Vermont’s First Multi-Use Community Solar Goes Live

Green Energy Times, October 2018
Thetford Strafford Community Solar: The first Multi-Use Community Solar in the State Goes Live!
by George Harvey
The Thetford Strafford Community Solar (TSCS) farm, in Thetford, Vermont, is now operational. Unlike the state’s earlier community solar installations, the TSCS farm has a mix of types of members. It was formed as a partnership of residents of Thetford, Strafford, and Norwich, a commercial farm, and the town of Thetford itself. Its mixed membership makes it a mixed-use community solar farm, the first of its kind in the state.
The solar array has 185 kilowatts of photovoltaic panels. Together, they should produce about 230,000 kilowatt-hours of electricity each year. The electricity is to be sold to Green Mountain Power (GMP) under a net-metering contract. GMP gets the renewable energy credits associated with the energy and retires them.

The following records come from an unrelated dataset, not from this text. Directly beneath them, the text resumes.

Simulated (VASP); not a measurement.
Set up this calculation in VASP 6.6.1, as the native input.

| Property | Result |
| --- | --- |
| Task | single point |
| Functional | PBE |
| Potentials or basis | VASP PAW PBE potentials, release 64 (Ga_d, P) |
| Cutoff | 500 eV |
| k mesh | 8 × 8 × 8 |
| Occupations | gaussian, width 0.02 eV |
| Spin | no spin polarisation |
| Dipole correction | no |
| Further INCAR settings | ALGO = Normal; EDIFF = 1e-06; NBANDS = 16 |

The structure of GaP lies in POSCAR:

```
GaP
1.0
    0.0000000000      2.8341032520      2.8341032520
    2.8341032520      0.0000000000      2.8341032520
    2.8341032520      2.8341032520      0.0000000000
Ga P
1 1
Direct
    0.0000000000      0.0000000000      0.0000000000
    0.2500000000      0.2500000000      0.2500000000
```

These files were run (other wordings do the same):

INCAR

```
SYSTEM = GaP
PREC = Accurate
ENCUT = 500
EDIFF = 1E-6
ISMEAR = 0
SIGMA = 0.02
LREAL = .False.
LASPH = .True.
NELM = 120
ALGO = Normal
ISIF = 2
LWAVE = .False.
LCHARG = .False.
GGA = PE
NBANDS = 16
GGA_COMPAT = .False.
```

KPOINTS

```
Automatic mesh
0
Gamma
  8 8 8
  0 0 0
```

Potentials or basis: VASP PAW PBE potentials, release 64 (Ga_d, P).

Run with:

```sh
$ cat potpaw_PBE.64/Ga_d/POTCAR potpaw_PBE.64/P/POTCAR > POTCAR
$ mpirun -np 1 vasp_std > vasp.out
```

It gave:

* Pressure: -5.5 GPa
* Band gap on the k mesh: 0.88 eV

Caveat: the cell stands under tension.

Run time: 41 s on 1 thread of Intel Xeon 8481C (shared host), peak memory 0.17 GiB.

Net-metering also benefits the owners of the system’s 187 shares, who invested $2,782 for each share, by reducing their electric bills. About 85% of the electricity their shares generate is credited to their GMP meter under net-metering to GMP. The remaining 15% of the electricity from the solar farm is credited to the Town of Thetford’s meters under a 25-year credit purchase agreement the town has entered into with TSCS, allowing the town to buy power at a discounted utility rate and providing a slight downward pressure on the tax burden to benefit all residents.
While most, or possibly all, of the owners bought shares in TSCS to help reduce the world’s carbon emissions, most may also have invested to save money. At least one customer bought two shares specifically to be able to cover the increased power consumption of new heat pumps. Dori Wolfe’s company, Wolfe Energy, already renewably powered, will be heated by getting electricity from its two shares.
Building the TSCS system engaged a number of subcontractors in Vermont and New Hampshire. Foremost among them was Norwich Solar, which built the TSCS array. There will also always be some maintenance to keep the array in top working order, plus the cost of insurance and taxes are the reasons why 15% of the power produced is sold to the Town of Thetford.
The organization is not the only thing novel about the installation. It does not have a fence to keep animals out. This is because the land is home to deer migration. There is technology making the fences unnecessary; one way to do this is to put a fabric coating on wires that make the array code-compliant in lieu of a fence. The absence of fences means that wildlife living patterns are not disrupted.